There's a very important phase of painting called sit back and take a look. It's a phase I'm in the middle of with three of these, and a phase I really struggle with. To start a picture, I find, doesn’t take much discipline. I tend to jump right in. (Which sometimes works, sometimes doesn't.) But removing yourself from the process of creating in order to regard your painting critically, in order to see where it’s going, to decide whether it’s working, whether it’s going to work. That takes a lot of guts. And far more discipline, because my first inclination is to shove forward when I encounter a problem. And that also can mean starting over, or running a good painting into the ground. Over-painting something. I struggle a lot with allowing myself to sit back and take a look. I tend to get nervous about the time ticking away.
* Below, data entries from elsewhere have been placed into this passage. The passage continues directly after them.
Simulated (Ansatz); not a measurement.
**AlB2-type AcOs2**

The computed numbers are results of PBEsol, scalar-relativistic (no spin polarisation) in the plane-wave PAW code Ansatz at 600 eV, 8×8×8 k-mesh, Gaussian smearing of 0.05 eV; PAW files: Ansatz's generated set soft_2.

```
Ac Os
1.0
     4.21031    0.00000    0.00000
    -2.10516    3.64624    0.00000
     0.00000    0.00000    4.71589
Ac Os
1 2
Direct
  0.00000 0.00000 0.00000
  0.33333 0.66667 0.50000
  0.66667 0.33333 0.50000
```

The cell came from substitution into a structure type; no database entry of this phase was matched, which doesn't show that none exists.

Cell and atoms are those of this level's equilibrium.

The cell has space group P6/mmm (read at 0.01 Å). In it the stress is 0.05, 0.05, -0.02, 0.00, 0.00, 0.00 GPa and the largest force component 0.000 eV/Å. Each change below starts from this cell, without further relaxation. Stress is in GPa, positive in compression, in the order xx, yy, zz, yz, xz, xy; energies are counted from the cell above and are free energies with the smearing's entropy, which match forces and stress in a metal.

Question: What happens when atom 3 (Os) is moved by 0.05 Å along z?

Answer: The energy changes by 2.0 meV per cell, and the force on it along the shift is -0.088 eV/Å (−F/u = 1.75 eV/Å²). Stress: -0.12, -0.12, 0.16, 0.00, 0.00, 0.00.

It’s one of the reasons I was so excited to find this book at the library not long ago: Picasso Paints a Portrait. It’s a photo-essay published in 1996 from a collection of photographs taken in 1957. And it is exactly what I wanted it to be: it depicts, simply, Picasso painting a portrait.


Moment for moment.


Line by line.


I love the progress pictures of the face itself, absolutely. I love the glimpse inside his studio.


What I love best about it, though, is the acknowledgement of this all-important step. The stopping and looking and considering where to go next.


It helps me so much that Picasso has a path he’s following, and that he gets a little lost sometimes.


And that he waits. He lets it happen.




For as long as it needs to.


I am immensely comforted by these pictures.